6 Principles of Getting Shit Done: You’re Not Done Until You’re Ready To Do It Again
Chapter 19
This post is a chapter of the book It Ain’t Gonna Lick Itself: Creating and Maintaining Living Spaces That Make Your Life Better (In Spite Of Everything) by Hanne Blank Boyd.
Click here for the full table of contents.
You’re not actually done brushing your teeth the instant the toothbrush bristles are no longer in direct contact with your pearly whites. I mean, you might at least want to spit and rinse, even if for some reason you don’t rinse off your toothbrush before you put it back (ew).
You aren’t done getting to work just because you’ve driven there and parked your car in the parking lot or walked from the transit stop to the front door of the building. You still have to actually, y’know, go in.

There’s often more to the task at hand than just the activity that gives the task its name. Actually finishing the task means doing whatever that is. When it comes to your household, it means making sure that whatever objects you’re working on and whatever tools and supplies you’ve been working with are ready to be used again.

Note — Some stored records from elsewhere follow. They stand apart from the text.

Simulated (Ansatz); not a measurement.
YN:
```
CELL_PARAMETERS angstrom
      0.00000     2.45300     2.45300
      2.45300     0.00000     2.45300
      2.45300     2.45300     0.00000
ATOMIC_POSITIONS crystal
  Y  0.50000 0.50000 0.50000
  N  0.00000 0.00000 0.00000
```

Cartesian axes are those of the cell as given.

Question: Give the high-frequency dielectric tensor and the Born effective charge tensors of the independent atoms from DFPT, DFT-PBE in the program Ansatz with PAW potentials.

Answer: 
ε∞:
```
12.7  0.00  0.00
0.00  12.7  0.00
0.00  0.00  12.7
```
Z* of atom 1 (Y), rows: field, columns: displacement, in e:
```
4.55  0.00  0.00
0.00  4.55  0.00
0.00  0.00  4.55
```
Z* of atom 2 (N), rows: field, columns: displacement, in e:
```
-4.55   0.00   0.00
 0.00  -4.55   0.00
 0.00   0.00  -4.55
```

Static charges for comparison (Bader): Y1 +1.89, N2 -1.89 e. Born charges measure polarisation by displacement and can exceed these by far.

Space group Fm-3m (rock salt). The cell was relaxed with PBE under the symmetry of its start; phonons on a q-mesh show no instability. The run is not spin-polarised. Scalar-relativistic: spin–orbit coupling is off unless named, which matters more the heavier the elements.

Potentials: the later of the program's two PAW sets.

I agree that in theory, it seems like “doing the dishes” should end when the soapy water has been rinsed from the last dish and the dish has been set in the drying rack. In truth, it’s not done until the soapy water has been drained out of the sink, the dish sponge or cloth has been rinsed out and wrung out and set somewhere that it will dry, the sink’s been rinsed out, and, yes, the dishes are dry and put away. The dishes are clean before then, yes. But they aren’t finished. They aren’t done. And thus they’re still in the process of “doing.”

Look, I know that there are a lot of people who firmly believe that if the laundry is clean and in a basket, it’s done.